Fridges
The best fridges for keeping your food fresh.
Considering buying a new fridge freezer? Read our comprehensive guide to picking the right model for you.
Side-by-side or vertical?
Big side-by-side fridge-freezers with chilled water and ice dispensers are a lot more energy-efficient than large models of old. The trouble is, they don’t compete with vertical models for usable space. That handy ice-and-water dispenser usually reduces the freezer space by around 30%.
The fridge and freezer compartments on side-by-side models are narrower and deeper than in a vertically stacked fridge. This will be a problem for anyone who has trouble finding things in the back. The freezers are especially narrow: in one of the models we tested, you can’t lie a large pizza flat.
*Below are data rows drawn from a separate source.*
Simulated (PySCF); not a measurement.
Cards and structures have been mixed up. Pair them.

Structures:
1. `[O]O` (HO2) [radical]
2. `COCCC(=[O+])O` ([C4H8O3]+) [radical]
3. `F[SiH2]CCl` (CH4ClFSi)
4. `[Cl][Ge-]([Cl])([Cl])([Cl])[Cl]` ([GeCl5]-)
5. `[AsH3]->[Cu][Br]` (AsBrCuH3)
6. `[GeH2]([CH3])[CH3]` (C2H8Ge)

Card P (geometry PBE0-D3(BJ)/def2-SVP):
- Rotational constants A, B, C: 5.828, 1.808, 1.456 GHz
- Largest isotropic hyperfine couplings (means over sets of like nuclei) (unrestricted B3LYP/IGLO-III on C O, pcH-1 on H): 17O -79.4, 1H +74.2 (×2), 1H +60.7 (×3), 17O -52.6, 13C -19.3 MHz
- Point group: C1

You also need to consider whether a side-by-side will fit your kitchen, or even through the doors into the house! Will there be room for the doors to open fully? These are big beasts, so check dimensions carefully.
Remember to allow ventilation space on the sides, back and top. It’s usually around 5cm, but ask the dealer for the exact requirements. The top can require up to 30cm clearance! Also, if they have a through-the-door icemaker and water dispenser, you will need to get a plumber to install them.
Top or bottom freezer?
Ultimately, it comes down to your needs and personal preference.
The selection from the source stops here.